Loss aversion — Kahneman & Tversky (1979) prospect theory; REPLICATION-FLAGGED: Gal & Rucker (2018) challenged universal 2:1 claim; Walasek/Mullett/Stewart meta-analytic re-examinations find coefficient ≈1.3 (or near 1 under symmetric conditions); Kahneman conceded "not a law of human nature"

Summary

Claim: Loss aversion is the finding that losses loom larger than equivalent gains in subjective experience. For new-site owners, a slow start is framed as a loss relative to the anchored vendor expectation, amplifying the urge to abandon or over-correct.

Source: Kahneman, D., & Tversky, A. (1979). "Prospect Theory: An Analysis of Decision under Risk." Econometrica 47(2):263–291.

Confidence: Industry-consensus that loss aversion EXISTS as a direction. Directional on MAGNITUDE.
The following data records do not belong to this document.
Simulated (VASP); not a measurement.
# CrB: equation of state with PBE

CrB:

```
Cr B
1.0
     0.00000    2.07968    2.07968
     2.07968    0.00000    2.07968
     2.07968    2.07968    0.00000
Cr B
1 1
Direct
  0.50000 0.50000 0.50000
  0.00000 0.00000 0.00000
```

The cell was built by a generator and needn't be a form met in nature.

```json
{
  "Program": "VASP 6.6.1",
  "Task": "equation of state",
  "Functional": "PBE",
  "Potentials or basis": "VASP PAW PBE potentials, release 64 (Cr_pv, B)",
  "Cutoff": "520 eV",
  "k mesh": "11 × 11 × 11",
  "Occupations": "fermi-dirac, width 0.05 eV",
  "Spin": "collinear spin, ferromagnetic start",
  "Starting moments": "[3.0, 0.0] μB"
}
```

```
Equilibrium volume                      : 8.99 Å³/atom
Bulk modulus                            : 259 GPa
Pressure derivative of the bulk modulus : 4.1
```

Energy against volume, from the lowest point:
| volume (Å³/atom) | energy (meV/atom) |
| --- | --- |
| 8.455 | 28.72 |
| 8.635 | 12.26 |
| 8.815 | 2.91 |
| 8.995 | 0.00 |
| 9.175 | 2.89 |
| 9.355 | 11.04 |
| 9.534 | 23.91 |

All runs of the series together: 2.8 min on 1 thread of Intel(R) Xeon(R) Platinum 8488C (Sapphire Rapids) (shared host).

The widely-cited "losses loom roughly 2× larger than gains" coefficient is no longer accepted as a universal value:

  • Gal & Rucker (2018) challenged the universal 2:1 claim and argued the field had over-extended the original finding.
  • Meta-analytic re-examinations by Walasek, Mullett & Stewart find the coefficient highly moderated and far lower (≈1.3), or near 1 under symmetric, unordered conditions.
  • Kahneman himself conceded the effect is "not a law of human nature that you have to find it in every context."

Caveat: Loss aversion is one of the two replication-flagged mechanisms in the brief (the other is Illusion of control — Langer (1975); REPLICATION-FLAGGED: classic Study 2 failed to replicate in Kühberger et al. (1995, four experiments, none successful)). Cite the direction confidently; do not cite the 2:1 coefficient as settled. How loss aversion scales to the "slow launch" framing specifically is unmodeled — a known gap.